The two expeditions to Alaska under the liberal patronage of Mr. John Wanamaker are accomplishing good results and have already sent valuable collections to the Museum. Mr. Louis Shotridge is continuing his studies among his own people, the Chilkats, in Southeastern Alaska. Mr. W. B. Van Valin, who arrived at Nome in July, has sent back some very interesting archaeological and ethnological specimens from that regions. He expects to spend the winter among the Eskimo along the coast between Nome and Point Barrow.
Mr. Alfred Hendrickson has presented to the Museum a stone axe found by him near Swedesboro, New Jersey.
Dr. Charles D. Hart has presented an elaborately carved dragon from China.
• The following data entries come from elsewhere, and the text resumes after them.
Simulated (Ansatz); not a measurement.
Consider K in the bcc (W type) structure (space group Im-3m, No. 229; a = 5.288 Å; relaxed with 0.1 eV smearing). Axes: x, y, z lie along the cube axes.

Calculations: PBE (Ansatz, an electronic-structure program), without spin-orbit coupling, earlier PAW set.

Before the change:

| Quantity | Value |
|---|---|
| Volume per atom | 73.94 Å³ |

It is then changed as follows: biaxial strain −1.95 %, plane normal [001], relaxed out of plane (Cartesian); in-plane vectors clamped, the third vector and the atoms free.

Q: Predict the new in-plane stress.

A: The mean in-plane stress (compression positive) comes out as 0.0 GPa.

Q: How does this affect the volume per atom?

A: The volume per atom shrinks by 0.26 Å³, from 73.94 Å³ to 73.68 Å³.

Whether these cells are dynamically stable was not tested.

Miss Florence Sibley has presented a valuable collection of Egyptian scarabs and amulets.
Mr. John B. Stetson has loaned to the Museum a mummified head of an Indian collected 200 years ago at the foot of the Andes, and formerly in the Alvarado Collection at Quito, Ecuador. Mr. Stetson has also placed on loan a beautifully decorated shirt of bark, an elaborate feather headdress, a native spear and other implements.
Miss Emmeline Goodman has placed on loan in the Museum an American Indian collection consisting of fine Navaho blankets, Sioux beadwork, California baskets, and costumes from the Northwest Coast.
Mrs. John Kearsley Mitchell has kindly loaned to the Museum a valuable collection of pottery. Three very interesting Greek vases from the collection are published in the current number of the JOURNAL.
Letters have been received from Mr. Alexander Scott stating that he expects to return to this country early in 1918. Mr. Scott has been collecting for the Museum in India since 1915 and will bring back with him the results of his work.
The George G. Heye North American Indian Collection which has been on exhibition for the past eight years, has been withdrawn from the Museum and will be exhibited in the new Museum of the American Indian in New York which has been founded by Mr. Heye.
The halls formerly occupied by the Heye Collection will now be devoted to the collections made by the recent South American Expedition and to other collections of the North and South American Indians which have been in storage owing to lack of sufficient exhibition room. The work of installing these new collections will occupy several months.
Dr. G. B. Gordon, the Director of the Museum, is away on a six months’ leave of absence and Dr. Farabee has been appointed Acting Director in his place.
Mr. H. U. Hall, the Assistant Curator of the Section of General Ethnology, left the Museum on July 15th in order to give his services to the country. He is now with the Second Pennsylvania Field Artillery at Camp Hancock, Augusta, Georgia.
Mr. B. W. Merwin, the Assistant Curator in the American Section, left the Museum on September 18th for military service. He is stationed at Macon, Georgia.
Since the last issue of the JOURNAL the Museum has published in the Babylonian Series a work by Dr. Stephen Langdon, Curator of the Babylonian Section, entitled A GILGAMESH EPIC.
Dr. Langdon will leave this country during September to give a course of lectures at Oxford University. He expects to return to the Museum in the early part of 1918.
The Museum has published in the Anthropological Series, Dr. Franz Boas’ work on GRAMMATICAL NOTES ON THE LANGUAGE OF THE TLINGIT INDIANS.
The Museum has published reproductions by the photostat process of two manuscripts in the Berendt Linguistic Collection. One of these manuscripts, DICCIONARIO POCOMCHI-CASTELLANO Y CARTELLANO-POCOMCHI, is the work of a Dominican missionary written about the end of the sixteenth century. It was presented to Dr. Berendt in 1875 by the cura of San Christobal Cahcoh in Guatemala. The second manuscript, PLATICAS DE LA HISTORIA SAGRADA EN LENGUA CACCHI, was written in the seventeenth century. Both manuscripts form part of the Daniel Garrison Brinton Collection in the Museum library.